During the ritual the casters must be in a strong Autumn regio. This ritual targets an Imperial army. The general responsible for the army (or the egregore if the general is not at Anvil) must be present throughout.

This ritual is an enchantment. A target may only be under one enchantment effect at a time.

Effects

While under the effect of this enchantment, the general of the target campaign army can issue the forced march or desperate reinforcement order. However, while the magic persists they lose any existing army quality - they cannot use any special orders or passive abilities granted by those qualities.

While the enchantment persists, the general responsible for the army experiences a roleplaying effect: you feel a strong affinity for maps, feeling driven to collect them and to spend your spare moments studying and memorizing them.

The effect lasts until the start of the next Profound Decisions Empire event.

Options

Any caster who has mastered the ritual may choose to substitute weltsilver for crystal mana when contributing to it. Every 2 ingots of weltsilver spent counts as 1 crystal mana when contributing to the ritual.

We spent the better part of a year and a half beating our heads against this ritual. We studied the trods in detail, wasted nearly six months with the vates trying to find a way to separate the energy the trods granted from the trods themselves. It was Lydia of Cantiarch's Hold who spotted the most obvious flaw – that while the under- and over-growth caused by the trods was easy enough for the sole traveller to circumvent it played havoc with the ability of a large body of people to travel.

In the end we realised our error – this was not about making the army “faster” or giving them more energy to march – it was about finding the best route to travel. As soon as we made that realisation we knew it must fall within the purview of Autumn – although Ramis i Ezmara I Erigo claimed it would be much more suited to the Realm of Night. I disagreed – perhaps it was my upbringing but I disliked the idea of guiding five thousand soldiers through dangerous terrain using “intuition” rather than solid intelligence.

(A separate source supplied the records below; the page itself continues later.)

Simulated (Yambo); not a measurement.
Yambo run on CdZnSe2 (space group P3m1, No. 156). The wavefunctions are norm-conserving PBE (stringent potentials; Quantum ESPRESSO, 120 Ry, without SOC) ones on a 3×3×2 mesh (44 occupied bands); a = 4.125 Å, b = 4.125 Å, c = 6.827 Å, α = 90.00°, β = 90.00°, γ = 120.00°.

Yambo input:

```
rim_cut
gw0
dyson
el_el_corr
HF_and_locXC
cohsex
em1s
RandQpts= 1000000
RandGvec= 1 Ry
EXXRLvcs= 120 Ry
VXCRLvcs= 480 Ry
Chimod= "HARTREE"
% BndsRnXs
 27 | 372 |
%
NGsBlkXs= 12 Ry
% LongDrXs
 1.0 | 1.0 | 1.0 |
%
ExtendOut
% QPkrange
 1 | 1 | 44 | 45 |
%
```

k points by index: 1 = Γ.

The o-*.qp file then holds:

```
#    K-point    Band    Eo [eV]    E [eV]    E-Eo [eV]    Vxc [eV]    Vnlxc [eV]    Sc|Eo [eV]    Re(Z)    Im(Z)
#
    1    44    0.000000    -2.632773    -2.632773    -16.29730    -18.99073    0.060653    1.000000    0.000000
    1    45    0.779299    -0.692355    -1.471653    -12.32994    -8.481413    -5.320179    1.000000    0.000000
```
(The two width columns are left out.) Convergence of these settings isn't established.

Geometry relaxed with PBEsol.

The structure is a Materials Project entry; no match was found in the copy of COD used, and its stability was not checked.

It was a Marcher landskeeper, Julia Whitestaff, a merrow, who solved the logical problems presented by the ritual – rather than try to make decisions, the magic presented the scouts and officers of the army each morning with a series of projections from which they were able to pick the route offering the best time to their next camping spot. The ritual was not infallible – no prognostication is – but over the course of several weeks we achieved a quite satisfactory level of success.

I was a little disappointed with the reception we received – we had created an elegant and potent ritual and all those arses in the Golden Pyramid did was whine that it was “too expensive.” I was a little surprised, but heartened, but the outrage this caused in the Shuttered Lantern who actually shouted the grandmaster down when he was expressing his “disappointment.” Trust the spies to realise the value of moving an army to a place the enemy believes it cannot reach ...

Callus Strategos, from Meditations

Description

This ritual was entered into Imperial lore during the Autumn Equinox 382YE by Marcus of Endsmeet, the Autumn archmage. The text that provided the ritual was part of the book Meditations, penned by a former Dean of the Lyceum from the reign of Empress Brannan. Callus Strategos, the author of the book, was known to be a particularly cynical critic of the Imperial Conclave during his life, and made it a point of principle not to allow many of the rituals he codified during his tenure as Dean to be added to Imperial lore.

The ritual enchants an army so that it is able to move quickly over long distances. This is not just a quality of speed - moving thousands of soldiers overland is a daunting logistical prospect. The ritual draws heavily on the autumn resonance of travel and communication. It helps to smooth the obstacles to easy travel through the power of serendipity and synchronicity, as well as granting the scouts and pathfinders of an army a supernatural ability to evaluate the relative benefits of potential routes through difficult terrain. Under the influence of this ritual, a captain can stand at a fork in the road and know with cool certainty whether one road will get them to their destination faster than the others. Any circumstantial problem that might delay or impede the armies progress to its destination is revealed, at least in general terms.

Beyond the power of travel, however, the ritual also enhances communication. Captains are quickly able to pass instructions to their soldiers, but the ritual also allows scouts and guides to share some of their expertise with the warriors they are guiding. Further, the resonance of bands makes it easier for individual soldiers to obey these orders or take advantage of this added expertise. Even when traveling out of sight of each other, soldiers in the army have a subconscious awareness of the rough location of the main body of the army, the direction and speed of travel, and the distance to any specific objective toward which the soldiers are moving.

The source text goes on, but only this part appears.